Joint S N A M E / C I M E M e e t i n g Discusses Heavy Lifts And Drydock O p e r a t i o ns

The Pacific Northwest Section of The Society of Naval Architects and Marine Engineers, and the Canadian Institute of Marine Engineers held their joint meeting recently at the Airport Inn Resort in Richmond, British Colombia.

Some 90 attendees heard Adrian Evans, vice president of Lackie Offshore Transportation, and Gregory Nordholm, vice president of Jensen Maritime, give a presentation titled "Modular Hydraulic Transporters and Their Role in Marine Heavy Lifts." Their paper described the engineering, planning, and special equipment utilized to transport and transfer several prefabricated modules, each weighing several hundred tons, from their erection site to a RO/ RO ship for shipment to Japan.
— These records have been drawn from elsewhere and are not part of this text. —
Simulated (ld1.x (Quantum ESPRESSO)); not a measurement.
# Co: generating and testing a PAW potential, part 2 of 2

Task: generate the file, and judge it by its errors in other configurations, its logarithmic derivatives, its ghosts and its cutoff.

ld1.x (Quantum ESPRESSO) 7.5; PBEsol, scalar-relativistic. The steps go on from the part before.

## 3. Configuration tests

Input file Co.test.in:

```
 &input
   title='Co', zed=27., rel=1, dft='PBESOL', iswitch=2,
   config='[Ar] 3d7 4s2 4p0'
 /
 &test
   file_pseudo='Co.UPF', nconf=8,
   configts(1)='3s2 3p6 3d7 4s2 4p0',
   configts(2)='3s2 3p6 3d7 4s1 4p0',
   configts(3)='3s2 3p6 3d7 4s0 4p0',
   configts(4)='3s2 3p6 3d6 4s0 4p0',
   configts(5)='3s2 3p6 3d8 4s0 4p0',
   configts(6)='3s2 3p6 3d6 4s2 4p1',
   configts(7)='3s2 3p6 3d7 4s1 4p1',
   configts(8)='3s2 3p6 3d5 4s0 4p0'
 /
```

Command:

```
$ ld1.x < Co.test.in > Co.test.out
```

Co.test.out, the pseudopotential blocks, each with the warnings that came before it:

The movement was done in two steps—overland for several kilometers to a waiting barge, then by barge to the ship.

Mr. Evans described the unique design of the wheeled, hydraulically suspended transporter that maintains the module's clearance and keeps it essentially level by hydraulically compensating for grades and irregularities in the overland portion of the trip, and greatly facilitates transfer to the barge or ship over a simple ramp system by virtue of the transporter's ability to transfer its weight at a controlled rate and at the same time allow adjustment for differences in deck elevation.

Mr. Nordholm explained the methods used to insure that at all times during the movement of the modules, the structural loads and stability of the modules, the transporter, and the vessels were kept within the conservative parameters that were developed for the movement by the authors' firms and the Salvage Association.

William Watson, ship manager for Burrard Yarrows Corporation, delivered a presentation titled, "Maintenance and Operation of Panamax Drydock Facility," in which he explained the complexities of planning, preparation, and actual drydocking of a ship.

Mr. Watson's description of the actual workings of the drydock's ballast/deballast systems, its controls, hauling machinery, and block placement, and the close coordination required between the dock, the ship, and its tugs provided a valuable perspective on the many critical aspects of the drydocking operation, which, when done by professionals, gives the observer the impression that the routine operation of drydocking a large ship is a simple one, when in fact nothing could be farther from the truth.